Delta Queen up for sale
Published 12:09 am Saturday, November 20, 2010
LITTLE ROCK, Ark. (AP) — The historic Delta Queen riverboat, now a floating hotel docked in Tennessee, is up for sale, and a group of Delta-region leaders hopes it gets tugged back into service carrying tourists on the big rivers in the nation’s midsection.
The 84-year-old Delta Queen, owned by Seattle-based cruise operator Ambassadors International, has been moored to a bank of the Tennessee River in Chattanooga for several years, offering overnight accommodation to visitors — but not cruising the river.
The company decided to solicit bids for the boat after receiving several inquiries, and Friday was the deadline, Ambassadors spokeswoman Vanessa Bloy said. She declined to say how many bids had been received or how much bidders were willing to pay.
The Delta Grassroots Caucus, a private group of public officials and civic leaders, is supporting an effort by the Save the Delta Queen 2010 coalition. The coalition, led by a former executive of the Delta Queen Steamboat Co., plans to put the boat back in operation carrying passengers on the Mississippi River and its tributaries, including the Ohio, Missouri and Arkansas rivers, the caucus said in a statement.
Visits by the Delta Queen could provide much-needed tourist revenue to economically troubled river towns in the Delta, the statement said. The caucus works with the federal Delta Regional Authority, which works to enhance the economy of the impoverished Mississippi Delta region in eight states.
“Thousands of well-off passengers would stop here and spend their money,” said caucus board member Kevin Smith, who lives in Helena-West Helena, a town along the Mississippi River.
He said he remembers how lively his hometown in Arkansas became when the Delta Queen made visits, as recently as the 1990s.

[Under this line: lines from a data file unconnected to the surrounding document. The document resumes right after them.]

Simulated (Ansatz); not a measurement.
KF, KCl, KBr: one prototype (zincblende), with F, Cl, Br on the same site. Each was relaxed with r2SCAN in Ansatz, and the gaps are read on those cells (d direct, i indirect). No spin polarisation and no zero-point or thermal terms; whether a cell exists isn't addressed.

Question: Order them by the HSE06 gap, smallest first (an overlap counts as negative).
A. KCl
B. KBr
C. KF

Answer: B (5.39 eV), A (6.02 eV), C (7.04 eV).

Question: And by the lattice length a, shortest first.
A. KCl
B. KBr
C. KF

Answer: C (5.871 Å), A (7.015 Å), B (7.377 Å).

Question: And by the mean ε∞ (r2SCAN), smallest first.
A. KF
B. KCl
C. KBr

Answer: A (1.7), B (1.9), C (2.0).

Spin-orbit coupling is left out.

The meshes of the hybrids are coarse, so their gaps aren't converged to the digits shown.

“Towns kind of wake up when they see the steamboat,” he said, adding that he was pleased to see renewed interest in returning the steamboat to service.
Bloy said Ambassadors International had no time frame for acting on bids it received for the Delta Queen, saying only: “We will make an announcement if there is a sale.”
She said the Delta Queen has a passenger capacity of 176. However, to carry that many, the boat’s owner would have to get approval from Congress to renew a waiver allowing the Delta Queen to carry more than 49 passengers.
There was no answer late Friday at a phone number listed for Robert Rintz of New Orleans, one of those spearheading the effort to get the riverboat back into action as a cruising vessel.